Tuesday, March 29, 2011

Circumloquacious

Philosophers are bad writers.  Generally speaking, this is a fact.  As a philosopher myself, and one who first voiced this observation (at least as far as I can tell), I'm coming to terms with this.  It isn't that we can't say what we mean-although few know what I'm talking about most of the time-but we can't just say what we mean.  When reading a philosopher's writing, we find ourselves re-reading sentences at an alarming clip.  And then, when that doesn't work, we have to back track.  You might start on chapter 5, but you'll be in chapter 3 before you know it.  Or watching Ducktales on youtube.

The reason I bring this up is because I'm on the stroll again.  The 'track', as it were.  For those of you unfamiliar with those brilliant colloquialisms, I'm whoring myself out.  Again.  As a writer.  Fortunately, this time it's for a philosophy class.  I don't have to cram three years of nursing school into twenty minutes of preparation.  This time.  And upon accepting this assignment, I was given a syllabus.  By one of my old teachers, actually.
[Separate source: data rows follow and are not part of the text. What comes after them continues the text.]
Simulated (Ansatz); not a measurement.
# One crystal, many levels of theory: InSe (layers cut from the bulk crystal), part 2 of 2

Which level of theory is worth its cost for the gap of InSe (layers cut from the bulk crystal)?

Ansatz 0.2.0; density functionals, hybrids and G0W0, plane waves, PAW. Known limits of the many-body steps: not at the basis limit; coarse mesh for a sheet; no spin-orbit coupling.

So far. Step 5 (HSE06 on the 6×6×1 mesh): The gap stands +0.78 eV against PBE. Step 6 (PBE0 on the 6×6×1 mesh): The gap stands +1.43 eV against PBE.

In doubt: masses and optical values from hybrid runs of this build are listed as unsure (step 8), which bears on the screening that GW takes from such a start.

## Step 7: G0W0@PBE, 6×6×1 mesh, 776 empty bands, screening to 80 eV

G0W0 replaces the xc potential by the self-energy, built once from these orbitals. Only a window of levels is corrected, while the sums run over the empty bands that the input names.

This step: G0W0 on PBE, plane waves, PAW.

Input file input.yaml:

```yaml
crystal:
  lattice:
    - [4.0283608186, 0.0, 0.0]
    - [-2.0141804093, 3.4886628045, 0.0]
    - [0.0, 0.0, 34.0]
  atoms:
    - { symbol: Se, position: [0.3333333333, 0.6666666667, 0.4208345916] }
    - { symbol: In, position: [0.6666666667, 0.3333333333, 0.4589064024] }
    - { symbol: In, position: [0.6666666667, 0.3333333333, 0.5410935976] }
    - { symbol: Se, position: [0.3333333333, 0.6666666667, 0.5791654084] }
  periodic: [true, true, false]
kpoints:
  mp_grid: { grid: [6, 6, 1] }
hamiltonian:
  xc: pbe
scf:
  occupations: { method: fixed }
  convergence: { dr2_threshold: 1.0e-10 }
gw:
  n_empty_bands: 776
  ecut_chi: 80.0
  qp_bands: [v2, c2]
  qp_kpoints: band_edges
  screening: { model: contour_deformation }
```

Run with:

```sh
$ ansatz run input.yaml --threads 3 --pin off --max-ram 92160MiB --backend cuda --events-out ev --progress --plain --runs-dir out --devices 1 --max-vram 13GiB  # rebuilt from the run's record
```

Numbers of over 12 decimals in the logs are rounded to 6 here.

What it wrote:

It was irritating to read.  The dude thought he was lecturing for Wittgenstein, Schopenhaur, and Descartes or something.  I mean, I knew what he was saying, but this is an intro to philosophy class.  These kids don't have a hundred units of this crap under their belts.  I remember the dude being uptight a little bit, but not this bad.  And I caught him using the wrong word.  Ha!  I told the kid that I'm helping cheat that he could use that if he wants to be smart guy for a day.  Just catch this clown in his egomaniac neurosis.

He said, in the syllabus, "circumlocutious".  Everyone knows the term is "circumloquacious".  Right?  A person can engage in 'circumlocution', as an activity and can possibly 'circumlocute', like as a verb.  But as a descriptor, the word is 'circumloquacious'.  Spell check and squiggly red lines can go eff themselves because I know the word, even if this thing's puny little dictionary doesn't.  So, it wouldn't matter if you asked someone off the streets whether or not they knew the word and they didn't, because who uses that?  But if you're gonna try to be Smarty McSmart pants Jenkins when teaching an intro to philosophy class, then you better get the word right.  Just sounds like when rappers  get over their terminological head and bust out some wrong ass words.  Act like a professional Schubert.  They are paying you right?

So, sorry for the worthless and 'periphrastic' post, but I'm just priming the pump for a night out on the town with my date.  A philosophy paper.  And so, even though I am, by my own definition, a bad writer I'm gonna crank another one out.

Sadly, I kind of embrace my bad writing.  Philosophy is like a cult.  It's been driven into our heads for so long that we have to 'can (as in the garbage can)' the ambiguity, that it's second nature.  I find myself getting irritated when I talk to people on the streets because they make vague arguments or use terms loosely.  Even at church, I find myself evaluating certain arguments for soundness.  I don't doubt the Bible or question God, but arguments that I hear from teachers get a close scrutiny.  I'm not sure if this is the best way to go through life, but the dice has been tossed.  Hope I don't crap out.

2 comments:

Peter Anderson said...

i love that you get into arguments with people on the street. and then get irritated when they cant hang.

Cwatts said...

Fools better step up their game if they're gonna disagree with me.